Ivory Coast Raises Cocoa Farmers Pay by 10% After Price Recovery

(Bloomberg) -- The world’s biggest cocoa producers raised the guaranteed pay for their farmers after a recovery in global prices.

Ivory Coast, the biggest grower, increased the so-called farmgate price by 10% to 825 CFA francs ($1.37) per kilogram for the bigger of the two annual harvests that begins on Tuesday, Lambert Kouassi Konan, president of cocoa regulator Le Conseil du Cafe-Cacao, told reporters in the commercial capital, Abidjan. Minimum pay was 750 francs per kilogram for the last main crop.

New York futures have risen by about a fifth over the past 12 months, a second year of gains on forecasts of a fairly balanced market after huge surpluses in 2017. Ivory Coast, which usually sells almost all its cocoa prior to start of the season, uses the value of these forward-sale deals to determine farmers’ pay.

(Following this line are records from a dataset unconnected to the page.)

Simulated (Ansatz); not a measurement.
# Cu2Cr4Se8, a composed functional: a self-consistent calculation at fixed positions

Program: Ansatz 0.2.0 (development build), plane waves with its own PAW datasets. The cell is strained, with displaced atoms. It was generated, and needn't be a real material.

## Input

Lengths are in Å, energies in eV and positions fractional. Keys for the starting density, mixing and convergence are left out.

Top Cocoa Growers Raise Farmers’ Pay After Price Recovery

While the nation is increasing farmers’ pay a second straight year, it still falls short of the 1,100 francs per kilogram that was set for the 2016-17 main crop. Ivory Coast and neighboring Ghana, the second-biggest grower, are banking on a mutual strategy to levy a premium of $400 per ton to increase growers’ compensation from October next year as both nations head for presidential elections in the last quarter of 2020.

Ghana set its farmgate price for the main harvest at 515 cedis ($95) per 64-kilogram bag, or 8,240 cedis per ton, Gyiele Nurah, the minister of state at the Ministry of Food and Agriculture, told farmers in the central town of Sunyani. The 8.4% increase is the first pay rise in three years.

Output Limit

The two countries will limit cocoa output this year to stimulate prices further and prevent an oversupply of beans, said Konan. Ivory Coast will set its ceiling at 2 million tons, he said. The figure is 7.5% lower than last season’s preliminary port arrivals of 2.15 million tons, and below forecasts of a record 2.23 million ton harvest for the new season, according to a Bloomberg survey.

“Together with Ghana we’ve voluntarily decided to limit production,” he said. “If we have too much quantity on the market we work against ourselves.”

While Ghana agreed to the proposal, the ceiling hasn’t been determined yet and such a measure would require parliamentary approval, Fiifi Boafo, a spokesman for Ghana Cocoa Board, said in Sunyani.

Analysts are doubting whether such a plan will work as farmers will probably opt to sell excess beans on the black market.

“The crop is on the trees,” Judy Ganes, president of J. Ganes Consulting in Panama City, said by email. “So it would require paying farmers for purchasing the crop, and then? Letting it sit stockpiled, or destroy it?”

London cocoa futures rose 0.6% to 1,879 pounds ($2,297) a ton at 2:25 p.m. in the city, extending this year’s gains for a most-active contract to 6.4%.

--With assistance from Nicholas Larkin.

To contact the reporters on this story: Leanne de Bassompierre in Abidjan at ldebassompie@bloomberg.net;Ekow Dontoh in Accra at edontoh@bloomberg.net;Marvin G. Perez in New York at mperez71@bloomberg.net

To contact the editors responsible for this story: Andre Janse van Vuuren at ajansevanvuu@bloomberg.net, Nicholas Larkin

©2019 Bloomberg L.P.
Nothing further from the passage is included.